Sunday, December 14, 2014

The Week That Was: American League Central

This continues a division-by-division look at last week's transactions in baseball. See the National League East entry for ground rules.

Traded for: RP Dan Jennings, SP Jeff Samardzija, RP Michael Ynoa
Free agents signed: OF Melky Cabrera, RP David Robertson
2015 Impact: The White Sox were 73-89 last season. That's not good. Only Boston, Houston, Minnesota, and Texas were worse. And now, they've got to be considered in contention in the not-all-that-great AL Central. What's somewhat amazing to me is that the White Sox don't have much a farm system, yet they were able to pull off prospects-for-players deals. Jennings is a lefty reliever with a 2.43 career ERA who's actually been better against right-handed hitters (.711 OPS) than lefties (.757), and Ynoa struck out 64 batters in 45.2 innings in A ball last season, but the key pickup is clearly Samardzija, who compiled a 2.99 ERA in 2014 in 33 starts split between the Cubs and Athletics. Jennings and former Yankees closer Robertson should help stabilize a bullpen that was second-to-last in the league in ERA and tied for third-most blown saves. Cabrera adds a good bat, with the caveats that he's 30 and last played more than 140 games in 2011.

2016+ Impact: The White Sox didn't give up a lot in these trades. If they can extend Samardzija, they win long-term as well as short-term. If they don't, the free agents they signed still probably tip the balance their way.

Traded for: 1B-OF Brandon Moss
Traded away: 2B Joe Wendle
Free agents signed: Nobody

2015 Impact: Yet another perplexing deal by the A's, who also traded Samardzija to the White Sox. Moss was an All-Star last year but he fell apart in the second half of the season (.173 batting average, .274 slugging percentage) due to a hip injury. He won't become a free agent until 2017. Wendle had a .725 OPS at AA this season, a little better than league average, but he's not young (24) and is blocked in Cleveland by Jason Kipnis. Assuming Moss's hip's OK, the Indians should be a better team in 2015 . . .

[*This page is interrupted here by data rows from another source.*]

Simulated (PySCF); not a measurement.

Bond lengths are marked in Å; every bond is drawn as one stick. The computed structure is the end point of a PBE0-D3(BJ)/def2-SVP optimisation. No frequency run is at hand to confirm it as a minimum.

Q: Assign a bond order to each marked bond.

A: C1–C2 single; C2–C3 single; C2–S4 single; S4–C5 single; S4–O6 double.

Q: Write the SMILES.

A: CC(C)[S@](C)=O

2016+ Impact: . . . and at least through 2016, after which Moss could walk.


Traded for: OF Yoenis Cespedes, SP Shane Green, SP Alfredo Simon, SP Gabe Speier, RP Alex Wilson
Traded away: SP Jonathon Crawford, IF Domingo Leyba, SP Rick Porcello, SP Robbie Ray, SS Eugenio Suarez
Free agents signed: Nobody

2015 Impact: Like the White Sox, the TIgers were able to add major league talent for a bunch of youngsters from one of baseball's weaker farm system, with the exception of Porcello, who's good. They filled a hole in the outfield with Cespedes (who will be a free agent after this season) and they hope that Green and Simon (who'll also be a free agent at the end of 2015) can take Porcello's place. That's likely a tall order, but the Tigers still have Anibal Sanchez, Justin Verlander, and David Price in the rotation. They'll be better this year, I think, but not by a lot.

2016+ Impact: Assuming Cespedes plays elsewhere in 2016, this trade works against the Tigers long-term unless one of the pitchers the Tigers acquired blossoms into a strong starter. 

Traded for: Nobody
Traded away: Nobody
Free agents signed: DH Kendrys Morales

2015 Impact: The Royals needed a DH, having lost Billy Butler to free agency, and they got Morales relatively cheaply (two years, $17 million). The thing is, he really stunk last year. His .218/.274/.338 slash line was that of a bad middle infielder, not a guy who's supposed to drive in runs. He's 31 and the Royals are hoping there's still gas in his tank. He was pretty decent the year before (.277/.336/.449 with 23 homers) in Seattle.

2016+ Impact: If Morales hits like a DH, the Royals will be fine for at least a couple years at the position.

Traded for: Nobody
Traded away: Nobody
Free agents signed: Torii Hunter, Ervin Santana

2015 Impact: I already discussed the Hunter signing, sort of. He'll be OK if the Twins don't expect him to be the way he was when he played for the team in 1999-2007. As for Santana, I've never been a big fan of his, because he's been basically a league-average pitcher (ERA, adjusted for home park, 1% worse than the league average, to be precise) for his career. He's started at least 30 games per year for five straight seasons, so he's durable. One hopeful sign: the percentage of batters he struck out has risen from 17% in 2012 to 22% in 2014. The Twins pitching staff is notoriously unable to throw pitches that miss bats, so Santana could help.

2016+ Impact: Hunter seems set to retire after 2015, so if the Twins are going to benefif longer term, Santana's got to be decent.